Mary, not entirely through her own efforts, had now set up a Privy Council through which she could rule, established her right to hear Mass in private and shown herself to the population of Edinburgh. Amongst her nobility, her more obvious opponents and allies had been identified and she felt that she could ignore her opponents, at least for the present. Knox she had met out of curiosity and had been baffled by his approach. He was the spiritual leader of a growing part of the population, but his religion was meaningless to her. For Mary, religion happened daily at Mass and was meant to comfort and soothe, not to disturb and provoke. She, therefore, classified the Reformation as a movement of undoubted importance to those who followed it, but, provided the reformers showed tolerance to those of her faith, it could be ignored as something which, quite simply, as yet required her to take no action.
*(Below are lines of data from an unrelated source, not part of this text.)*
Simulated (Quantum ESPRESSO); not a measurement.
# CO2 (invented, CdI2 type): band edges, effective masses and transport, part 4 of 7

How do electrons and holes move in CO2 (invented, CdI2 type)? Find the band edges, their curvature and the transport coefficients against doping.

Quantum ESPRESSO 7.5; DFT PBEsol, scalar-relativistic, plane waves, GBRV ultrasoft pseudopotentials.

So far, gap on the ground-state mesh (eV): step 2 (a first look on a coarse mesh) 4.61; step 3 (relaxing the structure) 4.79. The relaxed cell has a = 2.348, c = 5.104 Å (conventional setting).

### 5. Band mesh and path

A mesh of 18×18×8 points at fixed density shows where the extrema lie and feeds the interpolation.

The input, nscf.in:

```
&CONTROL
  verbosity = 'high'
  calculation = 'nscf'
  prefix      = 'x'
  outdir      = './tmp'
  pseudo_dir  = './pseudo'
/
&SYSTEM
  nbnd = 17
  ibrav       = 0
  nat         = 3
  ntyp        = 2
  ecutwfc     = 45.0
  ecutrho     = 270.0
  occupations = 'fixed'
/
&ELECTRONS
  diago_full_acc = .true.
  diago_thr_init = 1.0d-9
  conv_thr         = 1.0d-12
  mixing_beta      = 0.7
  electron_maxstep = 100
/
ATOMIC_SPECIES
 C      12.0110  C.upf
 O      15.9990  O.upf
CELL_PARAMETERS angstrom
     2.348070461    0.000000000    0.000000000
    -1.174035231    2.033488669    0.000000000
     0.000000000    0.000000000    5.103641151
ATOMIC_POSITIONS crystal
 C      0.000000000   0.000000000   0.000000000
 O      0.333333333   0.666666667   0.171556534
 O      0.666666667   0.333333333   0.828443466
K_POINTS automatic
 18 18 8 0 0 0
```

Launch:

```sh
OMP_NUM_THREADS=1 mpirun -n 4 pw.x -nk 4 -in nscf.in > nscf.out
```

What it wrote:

Mary’s next move was to show herself to the people outside Edinburgh, and on 11 September 1561, before the coming autumn gave notice of her first Scots winter, she set out for Linlithgow. Having left the palace eighteen years previously as an eight-month-old child to seek refuge in Stirling, she had no memories of the place. But now her father’s glorious fountain ran with wine as she returned, and some of her tapestries and wainscoting had already been sent ahead. The palace had been largely remodelled by James Hamilton of Finnart, a bastard son of Châtelherault. He had visited Blois and Amboise on the Loire and would have been introduced to François I’s prize guest, Leonardo da Vinci. Returning to Scotland he brought the latest
in French Renaissance design with him. Care had been taken to ensure that French noses would not be turned up, and instead of grunts of scorn there were gasps of admiration at the height of the palace and murmurs of approval at the elaborate carvings surrounding the windows and, most of all, the palace’s position on a low hill sweeping down to an extensive loch. Across the water and beyond the River Forth, the hills of Fife lay on the horizon, giving a hint of the more northerly mountains. It was a totally different location from the Loire and, importantly, demonstrated quite clearly that there was a Scottish Renaissance style of building, which, though deriving from the Franco-Italian style, had a separate, equally elegant manner of its own. Mary rode through the town and banqueted with the awe-struck local gentry while the court relaxed on the loch-side. After two days, the royal entourage travelled the same route as had the messenger with news of her birth nineteen years previously, and Mary arrived in Stirling to lodge in the castle which had once been her second home.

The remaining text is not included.